Before I share with you the dumb thing I said, I need to set
some expectations. I’m going to talk about a sad thing, but this post is not
about that sad thing. It’s about what I learned from being dumb during the sad
thing. Got it? Cool. Let’s get started.
I learned a thing last year. There’s a trick you can do with
T-shirts for people who are bedridden and can’t dress themselves. If you cut
most of the back of the T-shirt off but leave the neck hem intact, you can drape
the shirt over the person’s head and cover their shoulders and upper arms. The neck
hem holds the shirt in place. At a glance, it looks like they’re wearing a
shirt. This is nice for them because it helps keep their shoulders covered, and
it’s nice for the caregiver because it makes changing clothes much easier.
To put it differently, it provides some measure of dignity
to the wearer while easing the job of the caregiver.

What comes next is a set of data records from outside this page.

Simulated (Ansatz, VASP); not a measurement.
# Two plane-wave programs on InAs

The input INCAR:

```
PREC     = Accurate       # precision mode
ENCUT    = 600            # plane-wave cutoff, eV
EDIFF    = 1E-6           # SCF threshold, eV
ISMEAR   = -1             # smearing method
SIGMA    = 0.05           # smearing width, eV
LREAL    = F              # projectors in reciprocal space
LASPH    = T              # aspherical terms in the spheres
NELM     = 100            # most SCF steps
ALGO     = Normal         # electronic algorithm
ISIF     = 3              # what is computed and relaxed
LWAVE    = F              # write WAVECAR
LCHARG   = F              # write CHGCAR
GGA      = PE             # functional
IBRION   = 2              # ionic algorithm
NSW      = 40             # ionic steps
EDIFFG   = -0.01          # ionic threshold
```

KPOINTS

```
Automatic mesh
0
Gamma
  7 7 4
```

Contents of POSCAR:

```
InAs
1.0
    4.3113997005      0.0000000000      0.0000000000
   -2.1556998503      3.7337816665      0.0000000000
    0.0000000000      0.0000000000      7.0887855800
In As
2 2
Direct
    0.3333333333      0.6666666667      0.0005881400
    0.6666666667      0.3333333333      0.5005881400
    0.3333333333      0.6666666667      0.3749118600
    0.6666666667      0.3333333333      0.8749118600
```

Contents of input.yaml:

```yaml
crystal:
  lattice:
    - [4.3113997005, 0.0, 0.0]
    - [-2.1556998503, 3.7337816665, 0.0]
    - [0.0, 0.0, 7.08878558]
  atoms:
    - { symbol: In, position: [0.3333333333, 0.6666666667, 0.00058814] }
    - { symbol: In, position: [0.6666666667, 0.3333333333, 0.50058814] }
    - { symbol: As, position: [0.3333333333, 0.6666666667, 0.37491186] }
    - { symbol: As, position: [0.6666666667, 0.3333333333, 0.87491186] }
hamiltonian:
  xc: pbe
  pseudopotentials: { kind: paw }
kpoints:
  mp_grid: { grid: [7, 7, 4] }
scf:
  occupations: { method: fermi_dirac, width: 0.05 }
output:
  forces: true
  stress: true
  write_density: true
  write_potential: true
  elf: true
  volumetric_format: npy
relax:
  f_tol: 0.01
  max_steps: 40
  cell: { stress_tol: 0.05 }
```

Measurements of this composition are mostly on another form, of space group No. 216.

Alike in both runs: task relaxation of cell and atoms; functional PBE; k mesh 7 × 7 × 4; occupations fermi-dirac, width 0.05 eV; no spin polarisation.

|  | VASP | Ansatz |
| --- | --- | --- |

I was in my parent’s house the day my dad died. I was sitting
in the living room and listening to the mechanical pulse and whirr of his
oxygen machine coming from his bedroom. He was completely bedridden at this
point and unable to communicate. Mostly, he slept. The nurse stopped by for his
checkup and asked for help rolling him over. I’m told bed sores are no fun. I
volunteered.
We rolled him from his back to his side, and that’s when I
learned the T-shirt trick. His blanket slumped off, and his modified T-shirt
sagged to the side, dangling from his neck. There was my dad, naked and helpless
on his bed. It struck me as undignified.
Gone was the big beard and bellowing voice. Gone were the
strong hands and big arms. He was fading away. And it made me angry and sad
and, as mentioned at the beginning of this post, stupid.
“We don’t get much dignity at the end, do we,” I said. Those
might not have been the exact words, but they’re close enough.
The nurse looked at me aghast. She looked at me as if I had
just insulted my dying dad. Which, in retrospect, was an appropriate reaction. But
in the moment, it confused me. Surely this was not dignified. This was not how
it was supposed to be.
I looked at my dad, my dad who could not communicate, and I
saw a tear in his eye. And I was ashamed. In that place where he was dying,
where he was being cared for so well by my mom and the nurse, I was the one who
treated him poorly.
What did I expect? How did I expect him to die? Swinging a
sword while fighting a dragon? Set ablaze on a funeral pyre by his warrior kin?
What would a dignified end look like? What did it even mean to treat someone
with dignity when he could not talk or dress himself?
What I wasn’t thinking about in that moment was what dignity
really means. There are a lot a definitions, but my favorite is this:
the quality or state of being worthy, honored, or esteemed
from: https://www.merriam-webster.com/dictionary/dignity
To have dignity is to be worthy. Here was a man at the end of his long service to his King. Here was a son of God, his body worn out, ready to start his next journey. My dad’s dignity wasn’t based on eloquence or posture or position or title. His dignity was based on his innate worth as a human, as someone made in the image of God. Dying cannot take that dignity away.
But I could treat him without dignity. I could treat him in
an undignified manner. And that’s what I missed. My mom was treating my dad
with dignity by letting him wear his favorite shirts when it became too hard to
dress him. The nurse was treating him with dignity by keeping him comfortable in
his last days. And I didn’t see it. I saw my dad helpless and weak. I saw him
naked and broken. I couldn’t see past the pain to see him the way my mom saw
him. To see him how God saw him.
I’m not proud of that moment. I’m sharing it now because I
think I might not be the only person who sometimes fails to see past poverty
and sickness and pain. I think I might not be the only person who fails to see
the innate dignity that all humanity has because we’re made in God’s image. And
yes, we get that image dirty. We age. We abuse our bodies. We act in ways that
are unfitting for the sons and daughters of God that we can be.
But it’s there. Dignity. Worth. Value. It is a gift given to
us by the King of kings.
It is my hope and prayer that you are smarter than me. That
you don’t say stupid things to your dying father. That you can see the dignity
in all humanity by seeing the shape and shadow of the Creator in them.